John Cowan <cowan@x> wrote:

> Aaron W. Hsu scripsit:
>
> > > Less tendentiously, write/small-fast.
> > 
> > Have we done any benchmarks to see how fast this really is in practice? 
> > It seems like we are assuming it is faster, but I do not remember seeing 
> > anything indicating that it was really significantly faster than 
> > WRITE/SAFE. IMO, the lack of safety of WRITE/SMALL-FAST is hard to justify. 

[...]

> Alternatively, you can traverse the whole graph using the length algorithm
> before you start to print anything, but that necessarily costs time.

My question was not whether it costs time at all, but whether that cost is 
actually significant. I am sure that you could come up with some arbitrary 
micro-benchmarks that would allow you to measure this cost, but what I 
really want to know is whether this cost is a measurable, significant 
part of any unwanted lack in performance in non-trivial, practical code 
where people care about the speed of the program execution.

I strongly suspect, but have no proof, that the cost of having a safe 
write procedure is dwarfed by most other costs, and will not contribute 
significantly to the running time of the vast majority of programs, if 
it contributes significantly to any at all. If this suspicion is true, then 
there is no reason to have a standard, unsafe write procedure. The 
dangers that it necessarily entails cannot be justified, either in terms 
of the cost of putting in the standard itself, or the cost in maintainence 
compared to just using the safe variant. Like I said, in the worst case, 
this is a flag you switch on and off for compilers. I see no justification 
for putting it in the standard. I see justification for the other two 
variants, and I think that keeping the unsafe version and the shared 
version, but leaving the safe variant out of the standard is strange. 
It's like saying that we should have fx+ but not +, to me.

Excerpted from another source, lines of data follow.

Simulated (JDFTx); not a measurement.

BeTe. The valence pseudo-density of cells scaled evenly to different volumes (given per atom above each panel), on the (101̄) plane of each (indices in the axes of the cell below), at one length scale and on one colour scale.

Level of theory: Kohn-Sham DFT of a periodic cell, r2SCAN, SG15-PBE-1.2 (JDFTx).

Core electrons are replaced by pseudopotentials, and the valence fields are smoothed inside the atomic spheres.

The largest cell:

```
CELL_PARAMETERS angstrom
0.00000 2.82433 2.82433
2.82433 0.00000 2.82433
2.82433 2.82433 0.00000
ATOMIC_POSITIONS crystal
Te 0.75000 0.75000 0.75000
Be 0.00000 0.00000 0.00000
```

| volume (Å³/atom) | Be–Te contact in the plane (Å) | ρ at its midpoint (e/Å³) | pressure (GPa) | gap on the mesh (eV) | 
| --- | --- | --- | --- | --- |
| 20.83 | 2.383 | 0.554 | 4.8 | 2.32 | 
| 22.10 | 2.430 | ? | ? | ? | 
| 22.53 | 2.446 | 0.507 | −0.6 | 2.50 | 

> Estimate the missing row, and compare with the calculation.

> Lastly, write/small-fast is perfectly safe if you know you don't construct
> cycles, and lots of programs do know that (if they don't use set-car! or
> set-cdr!, for example).

Again, it strikes me as the wrong choice to have an unsafe variant sitting 
around for no demonstrable benefit, leaving out the safe one. This is a 
performance hack that need not be in the standard.

-- 
Aaron W. Hsu | arcfide@x | http://www.sacrideo.us
Programming is just another word for the lost art of thinking.